| While the properties of gasses may not seem at first to be important to the tudy of chemistry, it is actually fundamental. The earliest scientific experiments that established the atomic theory, such as Lavoisers's Lwa of Conservation of Mass and Dalton's Law of Multiple Proportions, commonly employed gaseos compounds. The use of gases was helpful, in part, because of gaseos compounds are usually simple and demonstrate the atomic nature of matter easier than complicated compounds.
Avagadro's Law is the simple gas law that directly expresses the atomic, or molecular nature of a gas. His law states that the volume of gas is proportional to the number of moles of a gas molecule, regardless of the chemical composition. This means that any sample of a gas at a certain volume, pressure and temperature will have the same number of moles as another sample that has the same volume, pressure, and temperature even if the two samples contain entirely different compounds. Thus, the volume, pressure, and temperature measurements of a gas sample provide a direct direct measurement of the number of moles of molecules without even knowing the chemical formula. In reactions involving gases one can use Avogadro's Law to track moles of product gases as they form and moles of reactant gases asd they are used up; a technique used by John Dalton in developling the Law of Multiple Proportions.

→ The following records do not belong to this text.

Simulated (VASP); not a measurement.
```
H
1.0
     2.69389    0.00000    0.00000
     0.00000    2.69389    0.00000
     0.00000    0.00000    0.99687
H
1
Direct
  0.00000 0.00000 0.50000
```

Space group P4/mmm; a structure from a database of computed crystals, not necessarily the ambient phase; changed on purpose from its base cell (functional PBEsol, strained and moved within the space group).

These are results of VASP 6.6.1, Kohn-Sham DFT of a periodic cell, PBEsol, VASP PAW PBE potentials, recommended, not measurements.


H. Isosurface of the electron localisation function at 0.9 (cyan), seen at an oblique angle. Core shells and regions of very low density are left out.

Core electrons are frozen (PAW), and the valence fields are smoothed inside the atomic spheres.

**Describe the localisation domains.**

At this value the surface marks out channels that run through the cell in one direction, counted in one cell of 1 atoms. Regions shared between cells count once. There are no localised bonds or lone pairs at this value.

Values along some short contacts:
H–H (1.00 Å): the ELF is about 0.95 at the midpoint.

In this experiment you will test Avogadro's Law by measuring the number of molecules in 45.0 mL samples of four different gases: nitrogen (N2), Oxygen (O2), propane (C3H8), and butane (C4H10) at room temperature and pressure. We will assume, however, we do not yet know the Ideal Gas Law, so the number of molecules will be determined by measuring the mass of the gas and using molar mass and Avogadro's number. In the end, if Avogadro's Law is ture then the number of gas molecules in each 45.0 mL sample should be the same (within experimental error). From the average number of molecules of gas in the 45.0 mL you will finnally test to see if your results also agree with the Ideal Gas Law by calculating the volume occupied by 1 mole of your gases at STP and comparing it to the Ideal Gas Law value of 22.4 L.